The Way I See Things


Arty farty disco hat

With the normal proviso that I'm not an expert (in anything) and that there could well be other species that look very similar, I'm going to assert that this tiny fungus is Lachnum virgineum, which is known in the UK as Snowy Disco and in the USA as Stalked Hairy Fairy Cup. When I say tiny, each of these little cups was between one and two millimetres across, and I didn't spot them at all until I was processing some images of Candlesnuff Fungus - huge in comparison - growing out of the same rotting elder log.

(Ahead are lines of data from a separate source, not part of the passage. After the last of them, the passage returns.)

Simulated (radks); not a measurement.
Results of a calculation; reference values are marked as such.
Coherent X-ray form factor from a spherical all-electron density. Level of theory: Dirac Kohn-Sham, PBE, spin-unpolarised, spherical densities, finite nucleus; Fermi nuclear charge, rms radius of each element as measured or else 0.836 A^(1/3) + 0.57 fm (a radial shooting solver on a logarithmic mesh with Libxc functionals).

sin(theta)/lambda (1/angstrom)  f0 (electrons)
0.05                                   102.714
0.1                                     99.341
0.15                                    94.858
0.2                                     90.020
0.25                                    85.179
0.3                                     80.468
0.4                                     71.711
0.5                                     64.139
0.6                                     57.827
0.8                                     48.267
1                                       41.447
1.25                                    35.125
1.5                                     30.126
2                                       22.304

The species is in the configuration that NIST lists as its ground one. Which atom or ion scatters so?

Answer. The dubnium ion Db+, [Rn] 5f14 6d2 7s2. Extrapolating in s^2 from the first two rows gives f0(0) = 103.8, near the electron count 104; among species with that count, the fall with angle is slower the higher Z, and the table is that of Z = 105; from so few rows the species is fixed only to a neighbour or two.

I haven't been able to find any fascinating information about this species, which may come as a relief to you if you're still reeling from yesterday's slime mould, and its cytoplasmic streaming. But referring back to that, I was pointed at this fascinating article today, by a contact over on Mastodon. Though it isn't actually the main thrust of the article, my favourite bit is the mental image of a slime mould finding its way through a maze to get to food.

Tonight's rather blurry extra records my Good Deed for the Day. I was on my way back to the house from returning the elder log to its home in the wild garden, when I spotted this Bombus terrestris queen, soaking wet and absolutely still, clinging to a tatty bloom of our Iceberg rose. She didn't move when I gently stroked her, and I wasn't sure that she hadn't already died, after being caught in torrential rain on the coldest day of the autumn so far. It was scheduled to rain again quite soon, and to get even colder overnight, so after some thought I snipped off the bloom, laid in on some straw in a cardboard box, and took it into the warm kitchen.

Within about ten minutes the bee had started to move around, though very slowly. I offered her a sip of sugar water, which she rejected. A few minutes later she began to try to climb the side of the box, so I took it out into the porch (which is just a roof on pillars, sheltering the front door), and put it down on a bird food container. I then went to get the camera, and by the time I got back she'd climbed onto the box flap and was vibrating her wings to warm them. I only managed three frames before she rose unsteadily into the air, hovered for a second, and then lifted and zoomed away. As I watched her go I laughed aloud with pleasure, to the evident bemusement of several dog walkers who were passing at the time.

When R arrived home and heard this story, he told me about a Bertrand Russell essay he's currently reading, in which he  defines love as moving "between two poles: on one side, pure delight in contemplation; on the other, pure benevolence." I think I can say that my interaction with the bee met both those criteria.